Let $F_1$, $F_2$ be subfields of $K$ and $\sigma\colon F_1\to F_2$ be a field isomorphism. Then I would intuitively guess that there should be a nice one-to-one correspondence between the following two sets:
Set 1. The set of all the automorphisms $\phi$ of $K$ such that the following diagram commutes:
Set 2. The set of all automorphisms $\psi$ of $K$ keeping $F_1$ fixed.
However, I am unsuccessful in my attempts to find any such correspondence (and getting frustrated now!). Is there any?
On
you cannot prove it, because it is not true. Take for example the nontrivial automorphism of $\mathbb{Q}(\sqrt{2})$ induced from $\sqrt{2} \mapsto -\sqrt{2}$. This cannot be extended to an automorphism of $\mathbb R$, so your first set is empty. However, the identity is an automorphism of $\mathbb R$ fixing $\mathbb{Q}(\sqrt{2})$, so your second set is nonempty.
If you can find a single such $\phi$, you have your correspondence: Add another column $F_1\hookrightarrow K$ to the left of your diagram, and attach it to your square via the identity map $F_1\to F_1$ and the map $\psi:K\to K$ being an element from your set 2. Observe that the composition of the entire bottom row $\phi\circ\psi:K\to K\to K$ is a corresponding element of set 1. It is not difficult to show that this correspondence is bijective.
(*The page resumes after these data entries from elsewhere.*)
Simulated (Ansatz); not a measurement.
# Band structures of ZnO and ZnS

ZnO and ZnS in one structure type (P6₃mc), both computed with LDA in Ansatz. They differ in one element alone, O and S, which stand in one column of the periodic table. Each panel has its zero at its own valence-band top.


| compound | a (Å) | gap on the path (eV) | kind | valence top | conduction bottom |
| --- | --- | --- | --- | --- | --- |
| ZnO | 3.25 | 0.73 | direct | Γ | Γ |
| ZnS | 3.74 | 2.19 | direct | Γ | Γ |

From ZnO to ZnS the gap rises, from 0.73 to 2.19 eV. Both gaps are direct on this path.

As for the existence of $\phi$, well, there lies the problem. Consider, for instance, the case of rational functions over the reals: $$ K=F_1=\Bbb R(x)\\ F_2=\Bbb R(x^2) $$ Here $\sigma$ takes any rational function and simply doubles all the exponents of every $x$ that appears in it. For example, $$f=\frac{x^3-2}{x^4+x^2-x}\implies \sigma(f)=\frac{x^6-2}{x^8+x^4-x^2}$$ There can be no $\phi$ in this scenario, because by commutativity of the diagram and $K=F_1$ we would have $\phi=\sigma$, but this is not surjective. Your set 1 is therefore empty, while your set 2 contains the identity.